In the ongoing debate about which Australian city is the nation’s ‘best’ we look at shopping in our latest Sydney vs Melbourne showdown.
Sydney’s picturesque weekend markets at The Rocks and Opera House offer high-end crafts, jewellery, quality Australian souvenirs and gourmet treats. (Try the sensational nougat at The Rocks.) Paddington Market is a Sydney institution – cool vintage and a springboard for many designers, including the trio behind Dinosaur Designs. Bondi, Balmain and Glebe markets all have that happening inner-city vibe. Paddy’s Market (all new stuff) is to Sydney what the Queen Victoria Market is to Melbourne. The Sunday Market at the Victorian Arts Centre, under the Brunswick-green umbrellas, is popular with souveniring city visitors. That’s if you can tear yourself away from the Federation Square Book Market (both new and second-hand) across Swanston St. Outside the CBD, the pick of Melbourne’s markets are Camberwell Market on Sundays – the spot for vintage finds, vinyl and books, bric-a-brac and more – and The Esplanade Sunday market in seaside St Kilda, which claims to be Melbourne’s oldest arts and craft market. Craft Markets of Victoria rotate among four locations (see www.craftmarket.com.au) including Flemington Racecourse, and specialise in everything home-cooked, hand-made and home-grown. Lots of great nosh to take home or eat as you go, like Dutch pancakes and Spanish doughnuts.

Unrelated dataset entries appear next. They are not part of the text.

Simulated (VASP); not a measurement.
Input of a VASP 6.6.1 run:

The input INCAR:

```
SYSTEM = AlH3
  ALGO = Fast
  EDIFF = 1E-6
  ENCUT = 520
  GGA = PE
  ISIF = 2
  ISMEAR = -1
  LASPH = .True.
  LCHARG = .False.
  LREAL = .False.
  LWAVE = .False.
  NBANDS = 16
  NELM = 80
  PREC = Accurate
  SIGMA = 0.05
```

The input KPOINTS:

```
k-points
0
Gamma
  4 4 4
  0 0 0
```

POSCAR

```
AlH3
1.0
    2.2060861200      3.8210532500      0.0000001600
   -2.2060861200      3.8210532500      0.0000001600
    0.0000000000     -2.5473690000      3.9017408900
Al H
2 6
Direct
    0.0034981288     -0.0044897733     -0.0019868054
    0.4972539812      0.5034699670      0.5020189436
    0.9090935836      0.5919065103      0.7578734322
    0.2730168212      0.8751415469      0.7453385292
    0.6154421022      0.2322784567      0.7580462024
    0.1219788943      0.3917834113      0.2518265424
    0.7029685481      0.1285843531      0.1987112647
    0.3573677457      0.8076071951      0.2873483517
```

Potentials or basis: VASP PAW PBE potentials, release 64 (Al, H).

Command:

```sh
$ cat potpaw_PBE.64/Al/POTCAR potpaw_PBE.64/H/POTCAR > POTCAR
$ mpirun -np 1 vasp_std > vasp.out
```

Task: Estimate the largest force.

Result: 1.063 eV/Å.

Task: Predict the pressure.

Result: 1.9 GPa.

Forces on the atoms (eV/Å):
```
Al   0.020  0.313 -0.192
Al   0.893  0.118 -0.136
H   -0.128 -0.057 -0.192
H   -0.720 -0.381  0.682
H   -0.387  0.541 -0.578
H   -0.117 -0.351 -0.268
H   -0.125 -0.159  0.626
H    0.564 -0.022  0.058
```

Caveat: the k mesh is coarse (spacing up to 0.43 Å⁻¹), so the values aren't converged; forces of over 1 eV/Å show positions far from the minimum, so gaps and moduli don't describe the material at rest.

It used to be said that Melbourne dines while Sydney goes out to eat. How the dining table has turned. Melbourne’s foodie scene is aghast at the decline of innovative, five-star restaurants, while $80 main courses and Sunday surcharges are swallowed up without complaint in Sydney. Nothing separates them in terms of food quality – Sydney’s Fish Market is a tourist attraction; the deli section at Melbourne’s Queen Victoria Market is a gourmand’s wonderland. But eating remains the No.1 sport in Melbourne and the top attraction for visitors.
Melbourne’s four distinct seasons (often in one day) provide more excuse to max out the credit card. Sydney’s the town for starlets and glamazons but the Melbourne shopping experience is more enjoyable and atmospheric. No interstate rivalry among the air-kissing fashionistas: both like to raid each other’s wardrobes. With good reason.
Winner: too tough to call
Sydney’s more outdoor orientation means faster, more tropical trends; Melbourne is, again, more serious and durable. Antique shopping feels less intimidating and more accessible in Sydney, with stores dotted along Parramatta Rd in the inner west, the Sydney Antique Centre in Surry Hills as well as the leafy Queen St in exclusive Woollahra. Slight edge to Melbourne because Melburnites do love to spend time and money on their nests. Church St Richmond, just north of the Yarra, has transformed itself into homewares central, and nearby Burnley, Bridge and Swan Streets offer everything from antique auction rooms to minimalist cool to recycled wood one-off pieces.
Melbourne is a Bibliophile’s heaven. Thank the weather. City and suburbs are studded with independent booksellers for whom books are a passion. Beacons in the book landscape include Readings Books & Music, with stores in Carlton, Hawthorn, Malvern and Port Melbourne; the venerable Hill of Content at the top of Bourke St, popular with literati and heavy hitters from Parliament (Jeff Kennett among the regulars); and The Avenue Bookshop in leafy Albert Park, which has won the Bookseller of the Year award numerous times. Kill City, in new premises on Swanston St, across the road from the Town Hall, provides over 15,000 titles and gory details of crimes both real and imagined.
Books for Cooks in Gertrude St Fitzroy can easily consume a whole afternoon (and if you get hungry there’s groovy Ladro just across the road). Book Street in Hampton is Nene King’s favourite bookshop in the whole world: “The smell of it is wonderful.” If you have to pick one location for books, go for Carlton. Populated by students from the Uni of Melbourne (with its own great bookshop), it has the flagship Readings on Lygon St, with Andrew’s Bookshop across the road, as well as the book supermarket Borders. A block away, side-by-side on Elgin St are Book Affair and Academic & General for pre-loved books. If you have a lot of time to browse, head to the Carlton Second-hand Bookshop, a terrace on Swanston St positively groaning with stacked shelves.
Gifts & Souvenirs
Sydney gets the lion’s share of overseas visitors and so has more of everything – both tasteful and tacky – to cater to this market. Koala purses, stubbie holders, novelty aprons and rude T-shirts abound, but also distinctive Aboriginal handicrafts, antiquarian prints and beautiful opal and south-sea pearl jewellery.